Introduction: How to Stop Cyberbullying in School (EDP Project)

With technology use increasing more and more in younger and younger children, it is essential that we be aware of the dangers that children can find themselves in such as cyberbullying. If we know the facts and how to stop it from happening, we can make their lives a little easier and spread a little more kindness throughout the school.

Step 1: Be Aware of Students' Actions and Reactions

When teachers, principals, and other staff are actively watching what is going on between their students, they will be able to pick up on signs that a student is not being treated kindly or with respect. The problems will be known by the educators and they can do their best to stop the problem before it gets out of hand. If a teacher is unaware of the activities going on in their classrooms, they are less likely to catch something going on outside of school. Another benefit of this is teachers know when it is appropriate to educate the students on the cause and effects of bullying in person or online.
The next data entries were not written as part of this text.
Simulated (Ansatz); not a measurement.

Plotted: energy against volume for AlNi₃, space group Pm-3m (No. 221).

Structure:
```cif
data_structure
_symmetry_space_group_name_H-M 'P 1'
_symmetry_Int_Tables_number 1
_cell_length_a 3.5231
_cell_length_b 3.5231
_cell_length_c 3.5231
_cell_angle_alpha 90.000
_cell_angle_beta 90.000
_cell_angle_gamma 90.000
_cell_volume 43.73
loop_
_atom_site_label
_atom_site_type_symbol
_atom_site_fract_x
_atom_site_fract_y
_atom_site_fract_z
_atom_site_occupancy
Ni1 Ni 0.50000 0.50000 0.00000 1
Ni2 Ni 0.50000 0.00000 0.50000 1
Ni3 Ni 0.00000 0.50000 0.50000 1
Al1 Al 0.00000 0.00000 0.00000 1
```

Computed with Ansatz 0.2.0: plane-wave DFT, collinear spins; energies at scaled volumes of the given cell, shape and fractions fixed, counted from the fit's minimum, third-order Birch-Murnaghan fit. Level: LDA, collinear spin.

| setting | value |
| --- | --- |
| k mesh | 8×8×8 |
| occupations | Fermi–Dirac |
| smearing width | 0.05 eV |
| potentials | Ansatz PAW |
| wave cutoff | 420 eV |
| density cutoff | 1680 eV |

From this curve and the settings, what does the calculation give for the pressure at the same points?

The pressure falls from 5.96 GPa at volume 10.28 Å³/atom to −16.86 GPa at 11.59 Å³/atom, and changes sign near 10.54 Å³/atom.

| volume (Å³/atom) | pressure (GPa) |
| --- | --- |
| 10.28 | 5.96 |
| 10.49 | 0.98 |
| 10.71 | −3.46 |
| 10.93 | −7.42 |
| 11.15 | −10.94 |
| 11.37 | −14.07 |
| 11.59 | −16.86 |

Step 2: Make Sure Parents Are Involved

Even though it is difficult to keep busy parents involved completely in their children's lives, it is important that they know enough of what they are doing in school and outside of school. Teachers can include the parents by sending them updates on schoolwork and information on important issues (like cyberbullying). If teachers are reminding students of the repercussions of cyberbullying and the same information is being reiterated at home, then they are more likely to avoid doing things online that they will regret. Parents can have a huge impact on the behavior of the child in and outside of school, and if they are engaged in their child's life, they can have such a positive impact and keep their kids from misbehaving online.

Step 3: Create a Safe Environment

This is something all educators should be implementing in their classroom, but they can also gear it towards a safe spot that students can talk about issues that are going on at home or online. When teachers give their students a sense of comfort and trust, they are more likely to come to them with problems they are having to look for a way to fix it. Teachers can do this by letting their students know that they keep their words confidential and they can trust them with their problems. When they sit down and talk to their teachers, they are able to work together to find a solution before something gets out of hand.

Step 4: Set Rules and Consequences in School

Students are more likely to behave when there is a clear set of rules and consequences for when the rules are broken. Sometimes schools are unable to get involved with cyberbullying because it is an issue outside of school and due to free speech rights, however, they can set regulations in advance with expectations of their students and punishments when those expectations are not held. Administration should do their best to communicate to the student body the seriousness of actions online. They must be informed that their actions online are no different than if they were in person and are taken very seriously. A strong set of rules will get this point across to students.

Step 5: Address Situation and Create Community

The school is a place for young people to learn, play, communicate, build relationships, etc. Cyberbullying is something that should be addressed before there is an incident in the school. Teachers and administration should be stepping up and speaking to the students about effects of their actions online. Students should be kind to one another, and even though not every student in a school will be friends, they all deserve to be treated with respect. They must think of one another as equals and work to maintain good relationships with their peers.